Social Media, Loneliness, and Isolation

Two recent articles in the Federalist are related to this blog’s theme of “relationships, power, and freedom.”  Both articles are packed with insights and I highly recommend you click on the links below and read them.

The Loneliness of Not Knowing Ourselves by D.C. McAllister and What Abortion Selfies Tell us about American Community, by Ben Domenech explore how social media seem to have made people more isolated, not less.  Ironically, social media can provide only a faint illusion of connection with others.  For too many, it’s become little more than veil for loneliness, making it even worse.  One danger is that as  people become more alienated and isolated, they become more susceptible to manipulation and control.
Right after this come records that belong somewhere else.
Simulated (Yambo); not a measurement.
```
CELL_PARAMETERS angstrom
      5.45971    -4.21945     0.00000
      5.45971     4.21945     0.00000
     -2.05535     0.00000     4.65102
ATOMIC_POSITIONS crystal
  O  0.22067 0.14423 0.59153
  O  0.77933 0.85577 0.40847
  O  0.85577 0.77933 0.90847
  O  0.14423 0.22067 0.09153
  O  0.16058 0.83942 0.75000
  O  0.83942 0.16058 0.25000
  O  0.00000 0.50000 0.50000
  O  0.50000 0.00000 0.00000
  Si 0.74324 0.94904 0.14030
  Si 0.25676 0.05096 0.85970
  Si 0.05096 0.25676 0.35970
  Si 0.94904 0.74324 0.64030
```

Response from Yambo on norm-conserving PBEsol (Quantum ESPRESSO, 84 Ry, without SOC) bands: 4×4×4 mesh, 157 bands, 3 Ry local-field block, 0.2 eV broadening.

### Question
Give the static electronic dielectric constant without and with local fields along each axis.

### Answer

Without the real connection of being in the physical presence of others, McAllister, notes, we cannot really be known either to ourselves or someone else.   We can’t really share.  She adds:  “And that is what we want. That is what human connection is all about. It’s being known. This is one of the great themes (and great comforts) of Scripture. We are known by God. Before we were born, he knew us (Jer. 1:5), he knows us better than we know ourselves (Rom. 8:27), the Shepherd knows his sheep (John 10:14), our Creator has searched us and knows us—and still loves us (Psalm 139).

Earlier this month, Ben Domenech reflected upon the decision of an abortion counselor to film her own surgical abortion and try to put a positive spin on it by posting the video to the internet:

“The concept of the abortion selfie is in some ways an inevitable consequence of an increasingly atomized culture. Consider instead the lure that would motivate one to seek to share this moment, and then to share in the reaction to this moment from social media, and then to share again in the reaction to that reaction in the pages of Cosmo. This is an individual seeking out the affirmation and attention of others – for good or ill, it is an attempt to find a community, a grasping for a sense of belonging.”

And I believe he is exactly right.  Her act was not only destructive of life and so much else, but it was also an act motivated by an urge for attention and validation, a craving for community. My hope is that as we better understand this motivation in human beings, we might learn how to breach the walls and overcome the forces that separate us.